Lare's Blog Beast

litmus green, guestbook, music, damnedsquad

 

Fri, 12 Jul 2002

Here goes nothing...
Succumbing to much pressure, I've decided to blog my thoughts that I voiced this past 4th of July. Seeing some of the dissappointing (yet expected) posts on the guestbook have made me think of some other fucked up shit. So I lump everything together:

For those that don't me too well, I was raised in a fairly devout Catholic family. At age 8 I became an alter boy, and no, I have never had any sick experiences with priests. Once I became a teenager, I stopped going to mass and quit "practicing" any religion at all. Yep, punk rock took over and I was an Anti-establishment, pro-animal, sexism fighting, no nuke, system bashing peace punk (tm).

I felt free in the scene, more in my element. I soaked it all in... gigs, records, videos, zines, protests, and any two-bit xeroxed flyer full of radical political thought. Needless to say, it was a change for me, but was it really different than what I was in before? Sure the belief system was different. But was I any more free?

In all my days of church going, I had never been so subjected to such close minded people. Yep, you read that right. The peace punk scene was LESS open minded. The people were more uniform in thought than the people I met in the Catholic Church. As ironic as it is, if you didn't follow the party line, you were looked down upon.

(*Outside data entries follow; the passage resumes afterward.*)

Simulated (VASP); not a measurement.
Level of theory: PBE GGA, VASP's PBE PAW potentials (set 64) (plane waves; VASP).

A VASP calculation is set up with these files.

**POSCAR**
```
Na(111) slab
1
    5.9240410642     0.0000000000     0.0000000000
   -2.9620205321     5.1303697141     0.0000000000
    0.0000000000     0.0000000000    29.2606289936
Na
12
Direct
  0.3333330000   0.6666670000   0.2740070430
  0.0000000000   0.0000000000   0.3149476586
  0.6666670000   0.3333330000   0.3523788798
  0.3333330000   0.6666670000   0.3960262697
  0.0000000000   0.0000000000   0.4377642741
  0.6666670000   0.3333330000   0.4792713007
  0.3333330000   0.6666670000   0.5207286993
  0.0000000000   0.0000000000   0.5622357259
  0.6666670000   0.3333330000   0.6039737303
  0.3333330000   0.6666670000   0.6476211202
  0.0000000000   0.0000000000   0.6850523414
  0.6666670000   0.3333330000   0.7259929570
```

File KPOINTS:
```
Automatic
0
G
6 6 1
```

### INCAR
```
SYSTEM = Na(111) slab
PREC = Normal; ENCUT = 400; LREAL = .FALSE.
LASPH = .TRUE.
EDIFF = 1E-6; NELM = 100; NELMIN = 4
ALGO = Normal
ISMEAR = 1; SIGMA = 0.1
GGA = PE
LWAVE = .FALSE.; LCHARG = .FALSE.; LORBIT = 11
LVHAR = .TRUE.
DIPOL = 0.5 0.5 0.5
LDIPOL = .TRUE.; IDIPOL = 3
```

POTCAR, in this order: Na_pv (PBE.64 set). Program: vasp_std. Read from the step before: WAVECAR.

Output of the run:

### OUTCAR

Reality can sometimes suck. And the reality of the situation is that peace punk did more to make me feel guilty. I had guilt over eating meat. I had guilt over trying to get into college. I had guilt over looking at an attractive woman. That's truly fucked up! Imagine that... a former alter boy didn't worry too much about sex until he became a punk. How much worse can it get? For fear of being seen as SEXIST, I avoided talking to women. Because many a time, my interest was met with anger and my motives were questioned. People thought I was just shy (which is true), but there was more to it. I tired of being under the microscope whenever I opened my mouth. It wasn't just about sex either.

Opening an anarchist ceneter involved some planning and the "collective" was short on common sense. Once, at an "anarchist" meeting of all places, I dared to disagree with a woman who everyone respected. Why? Because her idea was fucking stupid, that's why! When I called her on it and argued that her idea was bad, someone bothered to ask if I had a problem with a woman voicing her opinion. Of course not. Opinions are like assholes, everyone has them. But now the assholes are having opinions, and they're making decisions. It's little wonder why L.A.'s very own "De-Center" failed so miserably.

Does this mean that everyone associated in punk or the anarchist movement is a piece of shit. No, it doesn't. Do I hate punk? Hell no. I will always be a part of it. It will always be a part of me. Just last week, Ed and I downed a few pints and just reminisced about the gigs, parties, and people we missed. We talked about the first time we heard Conflict, we talked about first time we went to a gig. We just smiled and laughed. Dammit, I want to feel like that again. Litmus Green won't provide that for Ed anymore. I would be pissed off at him if he stayed with it (you think he's grumpy now?!?!). And if I look across the stage and see MY FRIEND uncomfortable, you can bet your ass I'm not happy either.

Do I have to accept what any band tells me? Fuck no. Punk has taught me to question everything, even punk itself. I look at the things I believed in 15 years ago. Most of those things are still there for me. Some aren't. Some have changed. Why? Because I refuse to be a self righteous asshole and think I figured out everything when I was 18. You know, racist still sucks. It always will. But my ideas of fighting racism have changed. I think some other methods might be more effective in keeping these idiots in check. I guess that means I'm "too old" or "grown up." There's a difference between giving up and growing smarter through experience.

Fuck those people who want me to be a static, stoic mind for the rest of my life. I will continue to think things through. And if I find something that makes more sense than my previous ideals, so be it. What I am going to do? Deny a self evident truth and stick to a flawed philosophy? I'll leave that to the carbon copy kids I see in uniform, complete with a "There is no authority but yourself" stencil on the back. When I was in Resist & Exist ('90-'92), it went from something important to a waste of fucking time. I never regretted leaving and I just wish I didn't wait so long before trying a band again. I won't make that mistake again.

Funny thing is, Crass went through this same thing. And they are all the better for it.